Submit or not submit

[Wim Roffal]

If I declare in a form a field with an id but without a name it will not be
submitted.
However, once I assign a name to it it seems that I am not able to undo
this.

If I say in javascript...

MyForm.MyField.name='fíeld1';
MyForm.MyField.name='';

....the result is a fieldname of length zero that is still submitted.

Similarly the delete operator does not work. If I write...

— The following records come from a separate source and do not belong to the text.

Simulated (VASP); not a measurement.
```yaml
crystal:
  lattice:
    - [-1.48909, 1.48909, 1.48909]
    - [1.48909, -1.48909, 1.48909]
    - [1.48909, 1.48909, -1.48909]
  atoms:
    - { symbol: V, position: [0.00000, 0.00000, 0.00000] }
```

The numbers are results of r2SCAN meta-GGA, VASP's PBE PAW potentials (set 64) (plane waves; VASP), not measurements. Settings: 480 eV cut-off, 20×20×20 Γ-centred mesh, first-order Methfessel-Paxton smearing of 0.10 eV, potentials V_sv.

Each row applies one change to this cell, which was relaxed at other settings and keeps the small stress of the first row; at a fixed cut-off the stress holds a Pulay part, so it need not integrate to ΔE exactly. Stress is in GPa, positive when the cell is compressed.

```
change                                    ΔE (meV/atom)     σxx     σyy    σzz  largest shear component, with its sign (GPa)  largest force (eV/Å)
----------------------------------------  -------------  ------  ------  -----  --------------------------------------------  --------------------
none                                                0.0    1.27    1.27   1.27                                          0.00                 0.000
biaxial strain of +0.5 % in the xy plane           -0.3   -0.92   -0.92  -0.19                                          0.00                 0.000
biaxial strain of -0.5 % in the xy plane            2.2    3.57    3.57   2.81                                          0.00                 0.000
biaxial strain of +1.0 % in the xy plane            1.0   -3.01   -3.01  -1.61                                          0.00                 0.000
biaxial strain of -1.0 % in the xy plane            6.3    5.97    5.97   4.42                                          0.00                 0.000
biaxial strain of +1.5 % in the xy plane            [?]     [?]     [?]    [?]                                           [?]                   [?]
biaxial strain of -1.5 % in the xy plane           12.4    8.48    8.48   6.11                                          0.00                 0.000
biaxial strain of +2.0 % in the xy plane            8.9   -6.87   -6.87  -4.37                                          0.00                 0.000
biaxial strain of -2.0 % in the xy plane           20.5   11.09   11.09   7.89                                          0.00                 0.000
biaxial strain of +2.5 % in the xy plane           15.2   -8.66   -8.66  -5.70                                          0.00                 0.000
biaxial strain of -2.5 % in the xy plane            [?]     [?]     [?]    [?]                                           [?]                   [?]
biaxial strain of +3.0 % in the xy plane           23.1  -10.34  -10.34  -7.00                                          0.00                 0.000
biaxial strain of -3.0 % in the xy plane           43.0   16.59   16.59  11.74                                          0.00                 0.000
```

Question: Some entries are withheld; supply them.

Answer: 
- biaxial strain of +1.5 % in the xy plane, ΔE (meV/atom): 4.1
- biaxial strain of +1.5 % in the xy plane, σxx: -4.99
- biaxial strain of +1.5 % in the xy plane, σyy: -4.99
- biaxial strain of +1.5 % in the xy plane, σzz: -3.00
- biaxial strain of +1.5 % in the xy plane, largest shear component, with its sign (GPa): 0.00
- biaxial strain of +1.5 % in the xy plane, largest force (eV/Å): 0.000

delete MyForm.MyField.name;

.... I get an error message.

Are there ways to accomplish what I want?

Thanks,
Wim

 

[Michael Winter]

Wim Roffal wrote on 22 Nov 2003:

If I declare in a form a field with an id but without a name it
will not be submitted.

<snip>

If all you want to do is stop a control from being submitted, disable
it, like so:

document.forms['form_name'].elements['control_name'].disabled = true;

Mike

 

[VK]

I would say - Submit!
And filter the submission on the server side (like all filelds with ""
value do not count).

On the client side you may use DOM:

with (document.myForm) {
removeChild(elements('myElement'));
}

Still not exactly what you want: it doesn't exclude an element from the
submission, it removes the element itself.

 

[Lasse Reichstein Nielsen]

If I declare in a form a field with an id but without a name it will not be
submitted.

Correct. According to the HTML specification, for a form control to be
successful (i.e., it will be submitted), it must have a control name.

However, once I assign a name to it it seems that I am not able to undo
this.

If I say in javascript...

MyForm.MyField.name='fíeld1';
MyForm.MyField.name='';

...the result is a fieldname of length zero that is still submitted.

It *is* a name property with a value that happens to be the empty
string. It's very much there.

Similarly the delete operator does not work. If I write...

delete MyForm.MyField.name;

... I get an error message.

That surprices me. That was what I would have suggested.
What error do you get?

Are there ways to accomplish what I want?

You can also try
document.forms.MyForm.elements.MyField.name = undefined;
It is not exactly the same as deleting the property,
but it is close.

(And that was a hint not to use the form ID as a global variable. It
won't work in, e.g., Mozilla/Netscape 6).

/L

 

[Wim Roffal]

Michael and Lasse, thanks for your replies:

Wim Roffal wrote on 22 Nov 2003:

document.forms['form_name'].elements['control_name'].disabled = true;

In this case I don't want the field disabled. The form is submitted in an
iframe, so I want to keep my page whole.

That surprices me. That was what I would have suggested.
What error do you get?

(translated form dutch) This action is not supported by this object.

You can also try
document.forms.MyForm.elements.MyField.name = undefined;
It is not exactly the same as deleting the property,
but it is close.

I tried it. But if I do this I it will submit the field with fieldname
"undefined". (yes, I did not use quotes).

(And that was a hint not to use the form ID as a global variable. It
won't work in, e.g., Mozilla/Netscape 6).

Thanks for the tip. I am testing this in IE 5.5 now.

Wim

 

[Janwillem Borleffs]

I tried it. But if I do this I it will submit the field with fieldname
"undefined". (yes, I did not use quotes).

What you can do, is remove the element by using the removeChild method:

function remove(f, e) {
var index = null;
for (var i = 0; i < f.childNodes.length; i++) {
if (f.childNodes.item(i).name == e) {
index = i;
break;
}
}
if (index === null) return;
return f.removeChild(f.childNodes.item(index));
}
....

<form method="get" action="">
<input type="hidden" name="element_a" value="1" />
<input type="hidden" name="element_b" value="1" />
<input type="button" value="remove element_a"
onclick="remove(form,'element_a')" />
<input type="button" value="remove element_b"
onclick="remove(form,'element_b')" />
</form>


JW

 

[Janwillem Borleffs]

function remove(f, e) {
var index = null;
for (var i = 0; i < f.childNodes.length; i++) {
if (f.childNodes.item(i).name == e) {
index = i;
break;
}
}
if (index === null) return;
return f.removeChild(f.childNodes.item(index));
}
...

This looks nicer and does the same:

function remove(f, e) {
for (var i = 0; i < f.childNodes.length; i++) {
if (f.childNodes.item(i).name == e) {
return f.removeChild(f.childNodes.item(i));
}
}
}


JW